"I think my child just pulled the fire alarm."
So, for those of you who missed my tweet on this, last Friday my hubby and I were out on an exciting date (including a thrilling trip to Home Depot looking for plumbing stuff) and had made our way toward the high point, frozen yogurt. Since this was sans child we were looking forward to full bowls with as much topping as we wanted (no need to set a good example). As you can probably guess from the quote however.... this goal was obscenely interrupted by the shrill sound of the fire alarm going off and the employees telling everyone they had to vacate the building.

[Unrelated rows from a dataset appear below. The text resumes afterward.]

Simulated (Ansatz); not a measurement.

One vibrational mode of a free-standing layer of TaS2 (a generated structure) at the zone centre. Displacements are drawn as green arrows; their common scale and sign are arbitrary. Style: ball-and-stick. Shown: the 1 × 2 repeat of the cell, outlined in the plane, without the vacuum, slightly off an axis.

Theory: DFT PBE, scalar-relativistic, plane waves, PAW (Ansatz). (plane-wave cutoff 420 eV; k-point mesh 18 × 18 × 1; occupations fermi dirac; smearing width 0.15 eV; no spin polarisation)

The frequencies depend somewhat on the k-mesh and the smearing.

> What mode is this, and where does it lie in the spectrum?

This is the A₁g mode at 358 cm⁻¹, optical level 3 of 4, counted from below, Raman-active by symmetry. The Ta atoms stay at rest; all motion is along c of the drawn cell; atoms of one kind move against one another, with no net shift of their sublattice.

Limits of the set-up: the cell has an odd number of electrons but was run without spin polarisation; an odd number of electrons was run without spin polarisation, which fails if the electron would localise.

Now, I took it as the hand of fate, sparing me from comitting the sin of gluttony. However, my husband saw it as a personal assault on his objective made by that little child. Since the perpetrator could not have been older than three, I sincerely doubt this. Still, it made me realize that conflict is all in the eye of the beholder.
We are taught, as writers, to build conflict into our stories. While this seems obvious, what I just realized was that even the definition of conflict can vary by character. So, while I said, oh well.... and continued on with our date; my hubby has now made it a personal goal to go back to that store at some point this week and get his chocolate fudge frozen yogurt with cookie dough, snickers and hot fudge sauce (can you guess his weakness?).
It is out of conflict such as this that a story is born. Imagine if he returned only to find it wasn't a prank and indeed there had been a fire. (We left quickly, so it is possible). Now let's say the business is closed for the month of November. But, in the meantime, he has promised this trip to our daughter (indeed true... and now that she has read this blog, I can assure you her bowl will be overflowing). Since living up to his promises is of utmost important to him, the conflict is now not just about his dessert, but also his abilities as a parent.
So, after writing this blog I can now see that my character bios need to include a section on what each character values most; and therefore what I can take away from them for the greatest story conflict (insert evil laugh here). My plan is to include some baseline questions like, what do they feel about honesty, family, and money.
Oh.... and of course, frozen yogurt.